LONDON — A Raytheon and Lockheed Martin team fired a Javelin missile using a Kongsberg remote launcher on a Titan unmanned ground vehicle built by Qinetiq North America and Estonian company Milrem Robotics at Redstone Arsenal Test Center in Alabama.
The demonstration validated the capability in mid-June, Brad Fibbs, of Raytheon, told Defense News in an interview at DSEI, a large European-focused defense conference and exposition.
Raytheon began putting together the team roughly a year ago, selecting a Milrem robotic ground vehicle that stood out at a Paris-based defense conference for its ability to accept a wide variety of payloads and its innovative, clean design, Fibbs said.
And the battle tested-Kongsberg remote launcher — Protector — was selected as well.

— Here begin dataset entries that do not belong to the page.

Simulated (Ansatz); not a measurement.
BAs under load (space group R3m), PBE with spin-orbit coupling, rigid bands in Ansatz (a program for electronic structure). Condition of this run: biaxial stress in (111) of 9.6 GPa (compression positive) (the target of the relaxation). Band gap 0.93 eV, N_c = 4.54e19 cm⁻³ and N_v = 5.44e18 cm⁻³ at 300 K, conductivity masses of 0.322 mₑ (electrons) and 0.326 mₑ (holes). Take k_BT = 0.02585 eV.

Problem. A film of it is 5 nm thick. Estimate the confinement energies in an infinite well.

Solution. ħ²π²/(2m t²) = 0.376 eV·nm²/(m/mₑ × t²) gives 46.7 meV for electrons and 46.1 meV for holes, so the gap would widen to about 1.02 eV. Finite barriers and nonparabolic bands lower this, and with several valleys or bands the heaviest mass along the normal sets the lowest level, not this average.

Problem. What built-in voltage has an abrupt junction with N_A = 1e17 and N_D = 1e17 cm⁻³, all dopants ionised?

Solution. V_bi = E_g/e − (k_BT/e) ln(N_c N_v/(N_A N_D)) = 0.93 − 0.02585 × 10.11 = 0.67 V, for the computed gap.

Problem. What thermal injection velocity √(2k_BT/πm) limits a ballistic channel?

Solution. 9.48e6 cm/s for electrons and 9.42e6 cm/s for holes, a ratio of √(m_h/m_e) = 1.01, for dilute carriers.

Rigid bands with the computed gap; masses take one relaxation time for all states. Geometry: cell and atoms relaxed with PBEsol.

The demonstration was targeted for the U.S. Army’s Tank-Automotive and Armaments Command (TACOM)’s efforts to examine robotics as a force multiplier, Fibbs said, “so you don’t have to burden the dismounted soldier too much, carry supplies, carry wounded, carry heavy effectors to the fight, so we knew that that was something they were looking for.”
The U.S. Army is in the particularly nascent stages of determining when and how it will use armed ground robots on the battlefield and so a system like Raytheon and Lockheed’s will show the service more regarding how these systems might be deployed and what requirements might be needed to shape future programs.
And it uses a weapon system already in the U.S. Army inventory.
The system used a secure RF link to the robot during the demonstration and transmitted and received video from the robot and the Kongsberg fire control, Fibbs said.
In the case of the system, a man is always in the loop as the robot does not use autonomous capability but remotely operated controls.
U.S. Army Futures Command is also looking for innovative ways to deploy effectors forward, especially as the U.S. continues to focus on Russian deterrence in the European theater and fielding capabilities that overmatch Russian capability.
The Russians have used Syria as a testing ground for capability including armed ground robots.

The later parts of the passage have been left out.